This week has been a whirlwind of crazy! Wednesday night hubs came into the living room and woke me up to tell me his great-grandmother had passed away. We debated our options for a while and I went back to bed with everything left hanging for the night. We had no idea about the arrangements or what hubs' work would let him do as far as time off went.
We were anxious about me making a seven hour trip after a minor spotting issue Thursday, and his dad suddenly changed his tune and seemed to think we should just stay home, but we really wanted to see them, and we knew in the coming months travel would only get more challenging. With the doctor's okay, we headed out around 4 am on Friday morning.
I'm so glad we chose to go. The circumstances were not the best, but it was wonderful to see everyone and it was great to celebrate the life of an amazing woman. We saw family that I have never met before. Right away, we realized everyone knew about our news and we were both overwhelmed by the love and the joy people had for us. There were people hubs had not seen since he was a little boy that would come up and hug us and congratulate us, saying they had prayed for us for so long and couldn't wait to meet our little one.
We didn't realize how much hubs' great grandmother knew about the past few months, but she knew it all. Hubs' grandmother told us she had cried and mourned deeply when we lost Espe. She prayed daily for us and was overjoyed when they told her we were expecting again. She made quick work to inform the whole family and instructed them all to pray for this tiny little person.

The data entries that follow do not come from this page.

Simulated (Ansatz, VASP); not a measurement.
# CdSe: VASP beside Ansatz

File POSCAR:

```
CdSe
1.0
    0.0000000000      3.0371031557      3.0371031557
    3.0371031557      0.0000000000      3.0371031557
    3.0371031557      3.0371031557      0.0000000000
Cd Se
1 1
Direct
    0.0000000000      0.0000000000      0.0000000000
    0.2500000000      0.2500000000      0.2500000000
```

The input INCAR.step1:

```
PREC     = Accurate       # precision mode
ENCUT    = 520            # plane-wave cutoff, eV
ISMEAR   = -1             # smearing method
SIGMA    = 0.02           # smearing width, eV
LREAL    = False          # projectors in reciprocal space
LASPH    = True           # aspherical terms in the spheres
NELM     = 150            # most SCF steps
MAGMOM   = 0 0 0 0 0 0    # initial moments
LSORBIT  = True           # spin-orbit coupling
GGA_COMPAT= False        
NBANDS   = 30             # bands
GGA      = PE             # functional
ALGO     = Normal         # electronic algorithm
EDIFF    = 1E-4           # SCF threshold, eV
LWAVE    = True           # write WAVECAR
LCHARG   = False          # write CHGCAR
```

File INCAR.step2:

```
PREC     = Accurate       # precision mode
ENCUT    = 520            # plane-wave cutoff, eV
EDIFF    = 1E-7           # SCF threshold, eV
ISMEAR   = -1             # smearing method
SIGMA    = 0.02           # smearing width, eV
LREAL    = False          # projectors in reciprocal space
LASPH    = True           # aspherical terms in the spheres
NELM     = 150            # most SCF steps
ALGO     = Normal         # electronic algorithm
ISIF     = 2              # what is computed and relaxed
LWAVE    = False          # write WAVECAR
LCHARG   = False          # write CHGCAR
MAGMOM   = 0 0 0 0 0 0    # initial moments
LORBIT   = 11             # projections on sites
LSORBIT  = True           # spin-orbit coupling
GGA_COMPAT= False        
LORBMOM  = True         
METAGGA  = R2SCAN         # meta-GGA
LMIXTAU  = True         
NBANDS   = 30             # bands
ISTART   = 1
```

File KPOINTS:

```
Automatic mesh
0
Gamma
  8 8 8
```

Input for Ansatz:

The drive to the funeral home and the church was an hour and a half from the in laws' house, so by the end of the funeral on Saturday, everyone was exhausted. In fact, Friday night on the way back from the visitation, I cried the entire way home. There were so many people, we had been going on very little sleep, I was hungry, and exhausted, and all I could do was cry. I worried hubs a bit at first, but I assured him I was just overwhelmed and tired.
Sunday morning we slept in and then hubs' dad decided to cook breakfast. I love his breakfast! While eating, my brother called. We had split the pups up, leaving our older dog Zina with my grandmother and Parker with my brother at my parents' house. Parker had slipped out that morning and my brother was frantic. He couldn't find him anywhere. I surprisingly didn't panic. I told him just to keep calling him and he would come back and to call us when he did. I didn't start to worry that much until later that afternoon when I woke from a two hour nap and still had not gotten a phone call.
Mom and Dad had been out of town and got back earlier than we did, so a search party ensued. My brother's girlfriend went through the wooded areas behind their house and they all drove around calling and searching. When we got there around midnight, there was still no sign of him. Parker was my first Christmas present from hubs and he has never wandered away that long. When he still didn't pop up Monday morning, I was certain we had lost him for good.
I called animal control and left a message early that morning with my number just in case they got any calls and mom and I left to run some errands. Around lunch time I got a phone call. The man that runs our tiny animal control center started asking me questions about when and where he was lost. Then he said "Does he happen to be a small, furry, apricot colored, pup?" Tears instantly poured down my face. He told me they had gotten a call about a small dog under a car in a field that was very scared and wouldn't come out. It happened to be across the street from my parents' home. I called hubs and he rushed down to scoop up a very dirty and very traumatized Parker.
This morning I woke up with all of my furry babies surrounding me in the bed and this amazing feeling of being loved and cared about. I feel so blessed. Hubs family put aside their feelings for a while this weekend to show us how much they cared for our little one while my family spent hours searching for our pup back home.
God answered many prayers this week for us, some tiny and some rather large, but everyone just as meaningful and wonderful to me.